I am a software engineer with about 20 years of experience, and lately I have felt a bit lost about what to do going forward.
For the context, I have always been passionate about software engineering, I started very young and have worked in it non stop every since. I mostly worked broadly in web development and have pretty-much mastered all areas and layers of the stack (infra and cloud, databases, backend, network, front-end and even a bit of mobile...). I've also been an indie game dev on my free time ever since.
For the last 5~10 years I have not been evolving or learning anymore in my daily job, and feel that I've basically seen everything. It only feels repetitive, and as I've lived through many tech bubbles, I don't get much interested in the major trends because the fundamentals are the same and everything old gets new again.

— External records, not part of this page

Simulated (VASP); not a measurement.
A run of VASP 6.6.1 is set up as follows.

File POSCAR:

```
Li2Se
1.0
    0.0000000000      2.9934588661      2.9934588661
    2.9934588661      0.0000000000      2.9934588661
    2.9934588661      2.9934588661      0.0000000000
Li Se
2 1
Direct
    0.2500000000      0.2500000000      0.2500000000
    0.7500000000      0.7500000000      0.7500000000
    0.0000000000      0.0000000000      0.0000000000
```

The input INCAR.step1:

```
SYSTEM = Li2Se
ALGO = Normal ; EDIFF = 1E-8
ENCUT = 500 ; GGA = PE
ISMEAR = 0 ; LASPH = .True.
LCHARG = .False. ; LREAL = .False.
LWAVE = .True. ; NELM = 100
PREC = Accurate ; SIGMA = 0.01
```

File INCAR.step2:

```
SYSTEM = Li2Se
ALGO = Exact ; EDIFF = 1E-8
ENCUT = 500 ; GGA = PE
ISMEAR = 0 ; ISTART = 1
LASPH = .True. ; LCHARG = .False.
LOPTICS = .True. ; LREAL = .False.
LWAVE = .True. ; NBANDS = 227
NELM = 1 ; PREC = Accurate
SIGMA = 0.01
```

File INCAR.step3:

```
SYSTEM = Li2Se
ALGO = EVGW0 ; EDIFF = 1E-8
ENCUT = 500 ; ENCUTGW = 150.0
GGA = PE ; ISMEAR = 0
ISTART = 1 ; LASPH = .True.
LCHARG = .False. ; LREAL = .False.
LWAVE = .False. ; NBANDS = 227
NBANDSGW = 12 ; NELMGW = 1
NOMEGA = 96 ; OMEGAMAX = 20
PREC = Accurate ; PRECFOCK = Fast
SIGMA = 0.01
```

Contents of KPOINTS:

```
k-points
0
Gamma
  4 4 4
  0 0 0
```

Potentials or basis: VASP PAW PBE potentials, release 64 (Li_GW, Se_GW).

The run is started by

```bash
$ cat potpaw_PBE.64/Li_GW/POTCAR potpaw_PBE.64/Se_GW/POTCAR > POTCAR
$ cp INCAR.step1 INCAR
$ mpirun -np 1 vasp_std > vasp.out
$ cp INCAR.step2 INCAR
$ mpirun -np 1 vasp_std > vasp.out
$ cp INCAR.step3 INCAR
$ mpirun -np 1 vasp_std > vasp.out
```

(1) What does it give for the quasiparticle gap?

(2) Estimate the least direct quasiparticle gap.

Over the years, I've worked in many companies, from big ones to fresh startups, B2B and B2C, in direct and as a contractor as well as web dev agencies. I've also found out that while I like tech leading and the various design and spec phases of software, I don't like managing people. I do not want to evolve as a CTO either because of those reasons and the endless meetings. But the industry seems to think that the normal path forward is to quit being a developer and manage people instead, which is a totally alien idea to me because it involves completely different skills and knowledge.
I am now at a step in my career where I find it impossible to find a company where my knowledge and experience is really valued and useful. I'm often the most senior, more than even the managers and CTOs, but have less power or influence and am just another cog in the machine. I see the mistakes being made and know what it will cost (because I've been there and done that many times), I do my best to explain that and recommend alternatives, but more often than not it still happens anyway.
I've long considered switching to game dev professionally since I find that it has a lot more fun and interesting challenge, and I yet have lots of things to learn there. But as a husband and a dad, the reputation of the industry (low salary and crunch time) makes it difficult to seriously consider. I'm now thinking that freelancing my be my best bet going forward, and then explore and build things from here.
I know that there are more senior (30, 40+ years...) people around here, so I'm curious to hear your experiences. Did you ever feel the same way, what did you do and how did you finally find a satisfying daily job?
Start by understanding both what you want to do and what you really don't want to do and understand that over time, both of these will probably change.
In most organizations, in order to make the most impact, you have to be at Management level. I think this is causing you some conflict, because you want to be impactful, but yet don't want a CTO-type position. As an Individual Contributor, even as a tech lead, people "above" you really just want you to keep your head down and keep cranking out product. Like it or not, titles have meaning. If you want to make changes, your position in the company needs to be one where they expect change to come from, or you need to get really good at pushing your ideas to others and you have to know those people well.
It's going to be difficult to be an upper-level tech employee at a smaller company and not manage people. The separation between technology lead and manager/supervisor tends to only happen at larger companies that can afford that specialization.
It may sound trite, but the reality is that you have to understand just what kind of job you want and then devote your energy towards finding that job.